In this conversation with Hannah, Gabriel’s description of the tapestries creates a powerful parallel between the art’s quiet, protected world and his yearning for Lakota. The dark, solitary museum room becomes a sanctuary from his public life, mirroring the “darkness,” “quiet,” and “solitude” he misses and echoing Hannah’s own comments about what she misses from the Amish community. This passage contrasts the spectacle of Gabriel’s fame with his deep desire for the simple, private world represented by the animals and gardens in the art.

“Day after day, night after night, these women arrived, a procession of gentle, industrious angels, all carefully scheduled and organized by Abiah. Dozens of women, old and young, most from our district, many from more distant places, took their turns ministering to Gabriel.”

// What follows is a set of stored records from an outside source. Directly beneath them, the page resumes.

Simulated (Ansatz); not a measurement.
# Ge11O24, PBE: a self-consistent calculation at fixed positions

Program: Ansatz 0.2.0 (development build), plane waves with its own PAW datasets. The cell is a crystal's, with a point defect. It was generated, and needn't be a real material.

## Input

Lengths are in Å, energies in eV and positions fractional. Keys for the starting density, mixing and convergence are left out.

(Part 4, Chapter 38, Page 289)

Hannah’s narration uses the metaphor of a “procession of gentle, industrious angels” to frame the Amish women’s organized, selfless care for the dying Gabriel. This moment stands in contrast to the community’s earlier shunning of Rachel, suggesting a form of collective atonement and highlighting the compassionate power of communal obligation. The scene demonstrates the support system within the Amish world, which mobilizes to offer physical and spiritual comfort in the face of suffering.

“Up from the grass and out of the woods came a bright green glow, as tens of thousands of flashing fireflies moved into the yard and coalesced into a single, vibrant cloud above us, a swirling column of light growing brighter, blindingly bright. […] Soon those fireflies descended, hovering like an insect hurricane over and around Gabriel’s bed.”


(Part 4, Chapter 40, Pages 298-299)

This passage employs magical realism to depict the moment of Gabriel’s death, transforming a natural phenomenon into a supernatural event. The simile “like an insect hurricane” conveys the overwhelming power of the fireflies, which function symbolically as agents of divine or natural grace, ushering his soul away. The visual imagery of the “blindingly bright” light elevates Gabriel’s passing to a transcendent, sacred experience.

“I would tell her this: all zealous belief, secular and spiritual, relies upon some blindness in the believers. Only in the brokenness of true humility can we see beyond the false borders we ourselves, saints and sinners alike, erect.”


(Part 4, Chapter 42, Page 310)

In this moment of reflection, Hannah articulates the central lesson of her spiritual journey, directly addressing the theme of the struggle for faith in the face of suffering. The juxtaposition of the “blindness” of zealous belief with the clarity that comes from “brokenness” encapsulates her evolution from a woman of rigid dogma to one who embraces the intellectual complexity inherent in spirituality. This statement serves as her final thesis on faith, arguing that true spiritual sight is achieved through the humility gained from enduring profound loss.